President of the Rochas Foundation Colleges and former Imo State governor, Owelle Rochas Okorocha, has raised the alarm over the increase in out-of-school children.
Okorocha also identified access to quality education as a viable tool to tackle security challenges in the northern parts of the country.
He said he will dedicate his life to fighting illiteracy which has continually fueled insecurity.
The former governor, who is also the Senator representing Imo West, urged well-to-do Nigerians to see how Almajirai can be given formal education, adding that as long as indigent children continue to roam the streets, insecurity will persist.
Okorocha, who spoke while receiving students of Rochas Okorocha Foundation College of Africa (ROFOCA) from South Sudan and Ethiopia in Abuja, said insurgency, banditry among others have linkage with illiteracy.
In his words, “all the well-to-do in the Southern and Northern parts of the country must pick at least one Almajiri and give him or her formal education. Insurgency is happening as a result of feeling of neglect, injustice and anger which is negatively expressed.
“In Nigeria we need to target the Almajiri children and give them quality education. Many of them have lost hope of becoming somebody in life. What will make them go into crime when they have the understanding that they can become a governor in the future? This is where the solution to ending insecurity in the region and by extension the country lies. We must all see them as our responsibilities.

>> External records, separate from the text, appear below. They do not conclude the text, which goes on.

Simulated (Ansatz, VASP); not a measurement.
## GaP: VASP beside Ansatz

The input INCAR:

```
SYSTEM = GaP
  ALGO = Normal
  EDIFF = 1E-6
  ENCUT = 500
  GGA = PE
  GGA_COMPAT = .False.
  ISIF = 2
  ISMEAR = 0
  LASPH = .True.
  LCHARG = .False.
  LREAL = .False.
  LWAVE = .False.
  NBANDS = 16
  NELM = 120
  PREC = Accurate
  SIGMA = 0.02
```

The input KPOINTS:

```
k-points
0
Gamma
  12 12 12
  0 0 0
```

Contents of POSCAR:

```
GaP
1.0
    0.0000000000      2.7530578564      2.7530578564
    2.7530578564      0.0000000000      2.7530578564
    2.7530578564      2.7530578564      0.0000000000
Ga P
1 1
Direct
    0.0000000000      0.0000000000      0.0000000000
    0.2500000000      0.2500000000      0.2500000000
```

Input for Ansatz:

“Do you ever think there would be any conflict between the North and South if this is done? No, It is through education that Nigeria can be united.”
The former governor also charged African leaders to make education accessible to poor children in the continent to give them opportunities like their counterparts in other parts of the world.
He added, “we need to join hands to tackle the issue of out-of-school children, it is another time bomb. At the Rochas Foundation College, we have trained over 30,000 students and among them today are doctors, lawyers and engineers, among others.
“We extended it to other African countries, today we have about 100 students from 22 African nations. So, we can leverage on education to develop the continent. African leaders are doing the much they can, but a lot more need to be done to educate African children.”